Problems about L2 Regularization excluding bias

I have implemented a simple network with nn.Module and I encountered the problem about regularization. The optimizer provides ‘weight_decay’, but it includes all the parameters. I want to do L2 excluding bias with which may cause underfitting.
I calculated the regular cost and separated the weight and bias. However when I applied them to torch.optim.Adam using param_groups the loss did not drop.
I wondered if there was any wrong with my code.

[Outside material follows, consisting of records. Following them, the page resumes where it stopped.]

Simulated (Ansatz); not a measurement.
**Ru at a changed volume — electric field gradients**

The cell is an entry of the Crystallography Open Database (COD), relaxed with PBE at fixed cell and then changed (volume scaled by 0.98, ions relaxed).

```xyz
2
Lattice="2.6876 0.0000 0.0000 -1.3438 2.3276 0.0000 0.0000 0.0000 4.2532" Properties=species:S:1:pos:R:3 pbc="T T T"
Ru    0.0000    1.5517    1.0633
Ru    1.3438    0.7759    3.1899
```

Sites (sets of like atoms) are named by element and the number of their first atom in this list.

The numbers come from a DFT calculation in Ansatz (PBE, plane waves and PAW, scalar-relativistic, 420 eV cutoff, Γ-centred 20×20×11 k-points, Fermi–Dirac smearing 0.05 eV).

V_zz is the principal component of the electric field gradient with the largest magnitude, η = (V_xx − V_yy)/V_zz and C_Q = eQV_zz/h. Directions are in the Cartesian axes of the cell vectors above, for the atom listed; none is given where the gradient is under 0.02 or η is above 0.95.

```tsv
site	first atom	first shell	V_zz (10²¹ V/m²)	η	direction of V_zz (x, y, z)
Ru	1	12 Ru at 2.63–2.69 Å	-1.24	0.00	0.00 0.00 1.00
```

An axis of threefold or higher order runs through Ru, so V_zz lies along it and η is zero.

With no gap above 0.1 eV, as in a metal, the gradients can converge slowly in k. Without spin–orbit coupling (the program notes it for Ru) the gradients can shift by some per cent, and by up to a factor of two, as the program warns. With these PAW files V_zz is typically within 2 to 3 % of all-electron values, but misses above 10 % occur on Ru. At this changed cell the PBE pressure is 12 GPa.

class CatNetwork(nn.Module):
    def __init__(self, in_dim, n_hidden_1, out_dim):
        super(CatNetwork, self).__init__()
        self.layer1 = nn.Sequential(
            nn.Linear(in_dim, n_hidden_1),
            nn.ReLU(True)
        )
        self.layer2 = nn.Sequential(
            nn.Linear(n_hidden_1, out_dim),
            nn.Sigmoid()
        )
    
    def forward(self, x):
        x = self.layer1(x)
        x = self.layer2(x)
        return x

    # Regularization cost
    def regularization(self, model, weight_decay):
        parameter_list = model.state_dict().keys()         # parameter list odict_keys(['layer1.0.weight', 'layer1.0.bias', 'layer2.0.weight', 'layer2.0.bias'])
        loss_reg = 0                                       
        for para in parameter_list:
            loss_reg += torch.sum(torch.square(model.state_dict()[para]))
        return weight_decay * loss_reg

model = CatNetwork(n_input, 16, 1)

# Separate weight and bias
weight_list = []; bias_list = []
for i in range(1, 3):
    para_weight = 'layer' + str(i) + '.0.weight'
    para_bias = 'layer' + str(i) + '.0.bias'
    weight_list += [model.state_dict()[para_weight]]
    bias_list += [model.state_dict()[para_bias]]

# loss function
criterion = nn.BCELoss()

# optimizer
optimizer = torch.optim.Adam([{'params': weight_list, 'weight_decay':1}, {'params': bias_list, 'weight_decay':0}], lr=lr)

...
for i in range(epoch_number);
    out = model(x)                                             
    loss = criterion(out, y) + model.regularization(model, weight_decay)  # loss + reg_cost
# I'm not sure whether I should add the regularization cost as I don't know how the 'weight_decay' method of optimizer really works.
# But it has no difference to the result whether I keep it or drop it.
...

You could check, if the parameters are updated using the current approach, as I’m not sure if your approach of using the state_dict to separate the weight and bias parameters would work.
Directly accessing the parameters would work:

weight_list = [p for n, p in model.named_parameters() if 'weight' in n]
bias_list = [p for n, p in model.named_parameters() if 'bias' in n]

Besides that you are using two weight decay approaches via the optimizer as well as your custom regularization so you should also check if you want to remove the regularization usage.

1 Like

Thanks a lot. I was even trying with nn.Parameters() to figure it out but failed.
Your method really works.